Sukkot, the Festival of Booths, which began Sunday September 23rd at sundown and will continue for seven days until sunset on Sunday the 30th. Last October the post entitled "Tents," explained what Sukkot was and why I love it. This year, I would like to take it a step further, a few more details with a picture of Christ celebrating Sukkot. Most of the Jewish festivals and holy days are times of rejoicing and celebration. While they may be a remembrance of sacrifices and difficulties, like the slavery in Egypt and wandering the desert for forty years, they are also times to celebrate gratitude for the wonderful acts of the Ancient of Day's faithfulness.

Celebrate the Festival of Tabernacles for seven days after you have gathered the produce of your threshing floor and your winepress. Be joyful at your festival—you, your sons and daughters, your male and female servants, and the Levites, the foreigners, the fatherless and the widows who live in your towns. For seven days celebrate the festival to the LORD your God at the place the LORD will choose. For the LORD your God will bless you in all your harvest and in all the work of your hands, and your joy will be complete. Deuteronomy 16:13-15 NIV

In a nutshell, the celebration of Sukkot calls for God's people to remember this world is not our permanent home, our existence here is temporary, just as the Children of Israel lived in "huts" while wandering the desert for forty years before Yahweh gave them the Promised Land as a permanent inheritance (Exodus 32:13). Sometimes our life on the earth is uncomfortable, we may get rained on and the sun may heat thing, but the "booth" provides shade and simple shelter. Sukkot is also a time of thanksgiving for the crops that have just been gathered from the field as Elohim's children recognize the provision for their lives.
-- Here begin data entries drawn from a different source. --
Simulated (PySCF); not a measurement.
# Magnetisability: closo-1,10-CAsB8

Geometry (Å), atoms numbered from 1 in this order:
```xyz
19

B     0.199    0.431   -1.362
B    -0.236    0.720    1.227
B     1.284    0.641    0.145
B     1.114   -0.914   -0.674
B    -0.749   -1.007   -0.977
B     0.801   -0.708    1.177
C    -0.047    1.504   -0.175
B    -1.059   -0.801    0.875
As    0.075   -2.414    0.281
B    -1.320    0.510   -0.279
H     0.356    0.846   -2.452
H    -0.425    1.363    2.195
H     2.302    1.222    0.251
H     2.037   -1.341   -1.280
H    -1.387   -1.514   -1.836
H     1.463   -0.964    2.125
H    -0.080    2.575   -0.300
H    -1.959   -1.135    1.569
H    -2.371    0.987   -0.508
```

“If you follow my decrees and are careful to obey my commands, I will send you rain in its season, and the ground will yield its crops and the trees their fruit." Leviticus 26:3-4 NIV

Winter in Israel is the rainy season that fills pools, cisterns and aquifers to sustain the people, livestock and crops for the coming year. Man can live for about three weeks without food, but less than three days without water. It is vital to all living things. At daybreak during the Temple period celebration of the Festival of Booths, a group of Levites and priests would descend from the Temple to the Shiloach stream, a spring outside the city wall, to draw three large jars of water which would be poured on the altar after the daily morning sacrifice. As the priests ascended back to the Temple, their arrival would be announced by trumpet blasts. Every night, excitement escalating each night, the pilgrims in the Temple area would celebrate the pouring of the water. Large caldrons would be lit , lighting the Temple mount as in mid-day. The people would dance, play symbols and lyres, juggling torches as onlookers join in the excitement. Simchat Best HaShoeivah, or Joyous Water Drawing Ceremony was the name of the last night of Sukkot. It was the pinnacle of the week-long celebration of God's abundant provision for their lives.

On the last and greatest day of the festival [Festival of Tabernacles], Jesus stood and said in a loud voice, “Let anyone who is thirsty come to Me and drink. Whoever believes in Me, as Scripture has said, rivers of living water will flow from within them.” By this He meant the Spirit, whom those who believed in Him were later to receive. Up to that time the Spirit had not been given, since Jesus had not yet been glorified. John 7:37-39 NIV

Can you picture the scene, kind of like Times Square on New Year's eve? Amongst the noice, our Jesus stands and asks if anyone is thirsty? The participants were celebrating water being poured on the alter while the Living Water was standing right in the middle of all the celebrations! Oh, that we would celebrate our LORD's sacrifice the way these God's people celebrate water from the Pool of Siloam.

Jesus answered, “Everyone who drinks this water will be thirsty again, but whoever drinks the water I give them will never thirst. Indeed, the water I give them will become in them a spring of water welling up to eternal life.” John 4:13-14 NIV

Precious LORD, You are our absolute provision, the Holy One who provides all we need on they earth and our eternal Promised Land. May we celebrate Your sacrificial love for us as You poured out Yourself for our redemption. Help us to celebrate You with abandon, joyously giving continuous praise and thanksgiving to our loving Father, the Savior and the Holy Spirit, the Living Water that satisfies. Amen.